Number 429, April 2009

Drafting a Listing Exclusion

A listing contract may say that no commission is payable in certain circumstances; for instance, if the buyer is a certain person. Since the particular circumstances are excluded from those that attract commission, this arrangement is often called a listing exclusion.

There is no standard wording for a listing exclusion. If the listing brokerage and seller agree to a listing exclusion, the listing licensee usually drafts the wording and adds it to the listing contract. Where the brokerage uses a preprinted form of listing contract, the licensee often adds the extra wording by hand.

In Berrettoni v. Hugh & McKinnon Realty Ltd., the Supreme Court of British Columbia strictly interpreted a listing exclusion against the brokerage that was claiming commission.1

The sellers had a long-standing dispute with the couple that owned the lot next door. The dispute arose from a restrictive covenant in the sellers’ title in favour of the lot next door. The covenant protected the neighbouring lot’s privacy and view by significantly limiting the size and location of any residence on the sellers’ property. This also lowered the market value of the sellers’ property. In an earlier attempt to remove the restrictive covenant, the sellers unsuccessfully sued their next door neighbours,2 one of whom then offered to buy the sellers’ property for a low price, which the sellers rejected.

When the sellers listed the property, they told the listing representative they didn’t want the property sold to one of the next door owners. Consequently, the licensee added a listing exclusion to the listing contract. The case doesn’t quote the actual wording used, but the exclusion apparently said that no commission was payable if the licensee sold the property to an owner next door.

The buyer was a business corporation, which turned out to be a company connected with one of the owners next door. This came to light when, in the course of completing the sale, it became evident that her name would ultimately appear as the new registered owner. Relying on the listing exclusion, the sellers refused to pay commission.

When the brokerage sued the sellers to recover commission, the Provincial Court of BC (Small Claims Division) ordered the sellers to pay it. The court read the exclusion clause in favour of the brokerage by implying two additional terms into the listing exclusion. The court implied that the brokerage would only lose commission if the listing representative knowingly sold the property to one of the neighbours next door, and that the listing licensee must show that he diligently tried to discover the identity of the purchaser.

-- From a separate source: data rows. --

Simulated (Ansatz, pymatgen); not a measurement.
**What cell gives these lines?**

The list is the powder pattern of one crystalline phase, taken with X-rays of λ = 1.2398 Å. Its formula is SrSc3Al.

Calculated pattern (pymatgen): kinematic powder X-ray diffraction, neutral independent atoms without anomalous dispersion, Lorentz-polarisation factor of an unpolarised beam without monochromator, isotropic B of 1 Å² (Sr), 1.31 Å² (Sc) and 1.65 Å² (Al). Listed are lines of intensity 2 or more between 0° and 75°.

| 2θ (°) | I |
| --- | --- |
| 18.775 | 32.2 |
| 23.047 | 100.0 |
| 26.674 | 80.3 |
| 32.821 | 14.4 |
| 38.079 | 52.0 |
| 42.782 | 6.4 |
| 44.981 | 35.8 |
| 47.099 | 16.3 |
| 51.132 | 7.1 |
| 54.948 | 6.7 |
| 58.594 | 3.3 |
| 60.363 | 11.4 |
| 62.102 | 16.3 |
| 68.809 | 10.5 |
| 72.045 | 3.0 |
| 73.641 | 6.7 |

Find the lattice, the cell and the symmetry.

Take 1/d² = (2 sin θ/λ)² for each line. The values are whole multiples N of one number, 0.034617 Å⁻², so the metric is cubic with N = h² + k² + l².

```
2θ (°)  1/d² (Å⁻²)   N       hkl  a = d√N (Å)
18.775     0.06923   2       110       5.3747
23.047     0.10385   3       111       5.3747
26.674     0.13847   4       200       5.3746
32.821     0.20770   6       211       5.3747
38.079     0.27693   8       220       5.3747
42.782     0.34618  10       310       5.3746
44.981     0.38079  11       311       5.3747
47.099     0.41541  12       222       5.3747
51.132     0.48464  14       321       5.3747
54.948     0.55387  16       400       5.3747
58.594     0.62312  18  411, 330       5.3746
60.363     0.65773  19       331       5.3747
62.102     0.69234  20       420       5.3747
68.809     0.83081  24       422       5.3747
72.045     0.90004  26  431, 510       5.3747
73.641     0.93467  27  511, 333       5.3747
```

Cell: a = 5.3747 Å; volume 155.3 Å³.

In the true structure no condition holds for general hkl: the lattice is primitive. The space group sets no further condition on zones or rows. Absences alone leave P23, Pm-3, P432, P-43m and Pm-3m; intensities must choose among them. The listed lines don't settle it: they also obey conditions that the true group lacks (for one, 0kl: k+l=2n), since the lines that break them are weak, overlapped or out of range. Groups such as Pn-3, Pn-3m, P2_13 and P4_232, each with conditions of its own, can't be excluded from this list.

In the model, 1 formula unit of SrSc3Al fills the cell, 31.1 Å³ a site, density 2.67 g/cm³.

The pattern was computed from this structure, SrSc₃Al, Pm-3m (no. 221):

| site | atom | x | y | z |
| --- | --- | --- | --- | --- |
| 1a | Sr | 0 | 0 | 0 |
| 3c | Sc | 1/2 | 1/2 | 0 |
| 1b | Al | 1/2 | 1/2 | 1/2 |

When the sellers appealed, the Supreme Court of British Columbia overturned the lower court’s decision. A court will imply a term into a contract where it’s clear the parties themselves must have intended it, either because the implied term is necessary for the efficient business of the parties, or where the term to be implied represents the obvious, but unexpressed, intention of the parties. Here, the common intention was to prevent a sale to particular neighbours. The listing exclusion spoke for itself; it wasn’t necessary to imply any additional terms into it. The Supreme Court strictly interpreted the wording of the listing exclusion against the licensee.

When drafting a listing exclusion, choose your wording carefully. For instance, when excluding commission if a particular buyer purchases the property, use wording to the effect that no commission is payable if the licensee knowingly facilitates a sale to that buyer, or fails to reasonably inquire into the identity of the purchaser.

Mike Mangan
B.A., LL.B.

  1. Berrettoni v. Hugh & McKinnon Realty Ltd., 2008 BCSC 307.
  2. Berrettoni Estate v. Belzberg, 2006 BCSC 225.